This is NetApp case # 2004504803.
The issue occurs when NFSv4 client sends old state-id to NetApp & NetApp responds that it is an invalid state-id than expected. So NFSv4 client not querying NetApp to get the most recent state-id, instead it keeps sending old state-id & NetApp keeps responding that it is old state-id. So they both go in indefinite loop at this point. If you capture tcpdump on NFSv4 client side, you would see this occurring continuously. At this point, NFSv4 client hangs or becomes really really slow. If you are running scripts out of NFSv4 exports, they would never complete & corresponding processes would pile up on client.

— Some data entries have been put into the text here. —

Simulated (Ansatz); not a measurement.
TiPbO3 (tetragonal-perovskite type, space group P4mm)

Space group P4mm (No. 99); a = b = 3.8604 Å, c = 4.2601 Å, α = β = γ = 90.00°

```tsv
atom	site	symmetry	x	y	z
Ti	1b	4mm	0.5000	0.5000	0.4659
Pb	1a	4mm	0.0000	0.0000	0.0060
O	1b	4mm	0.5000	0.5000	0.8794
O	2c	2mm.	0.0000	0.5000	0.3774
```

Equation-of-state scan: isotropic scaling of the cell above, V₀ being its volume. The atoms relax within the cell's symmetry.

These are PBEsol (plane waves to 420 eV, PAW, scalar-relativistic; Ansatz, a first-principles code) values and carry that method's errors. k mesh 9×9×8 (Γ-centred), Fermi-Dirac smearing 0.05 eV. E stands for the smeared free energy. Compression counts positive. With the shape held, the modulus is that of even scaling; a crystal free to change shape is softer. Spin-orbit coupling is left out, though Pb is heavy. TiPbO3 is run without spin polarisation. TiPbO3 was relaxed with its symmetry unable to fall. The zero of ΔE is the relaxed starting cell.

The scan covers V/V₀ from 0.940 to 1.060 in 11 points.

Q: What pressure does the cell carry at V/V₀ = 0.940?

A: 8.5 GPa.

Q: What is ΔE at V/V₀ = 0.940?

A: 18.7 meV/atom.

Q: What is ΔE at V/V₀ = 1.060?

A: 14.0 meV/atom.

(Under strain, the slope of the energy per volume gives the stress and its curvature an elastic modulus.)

Below was NetApp's response :
"I can't pin it down to any specific ONTAP issue. The client sends us a state-id that is for a previous locking state and doesn't ever seem to try and correct this. Without seeing the trigger, it hard to say how this state is caused (we would need a capture as the problem occurs, showing the transitioning state). It's possible that if the issue was caused by an OPEN_DOWNGRADE call, that an upgrade would provide some relief from ONTAP perspective, but the client should be able to recover from this error. So far, this appears to be a client side issue which the client should be able to recover from."
Oracle's response was below :
"At this point, we may not have a solution that will work properly on this very aging kernel (which was created before NFSv4 was even a draft spec; *everything* about its NFSv4 code is backported piecemeal).
As a rule of thumb, we highly recommend that anyone using NFSv4 in production environments make use of the Unbreakable Enterprise Kernel (UEK).
If at all possible, please try UEKr2 on at least one of these boxes and see whether the issue can be reproduced. The current version is 2.6.39-400.109.6.el5uek. The NFSv4 code in that kernel is considerably newer
than in RHCK, with much more active NFSv4 production workloads. This is likely to be the easiest (and most stable) resolution available for this issue.
We will continue to look into this in RHCK, but if a UEK upgrade is possible, that will likely solve this issue as well as many more well-known bugs."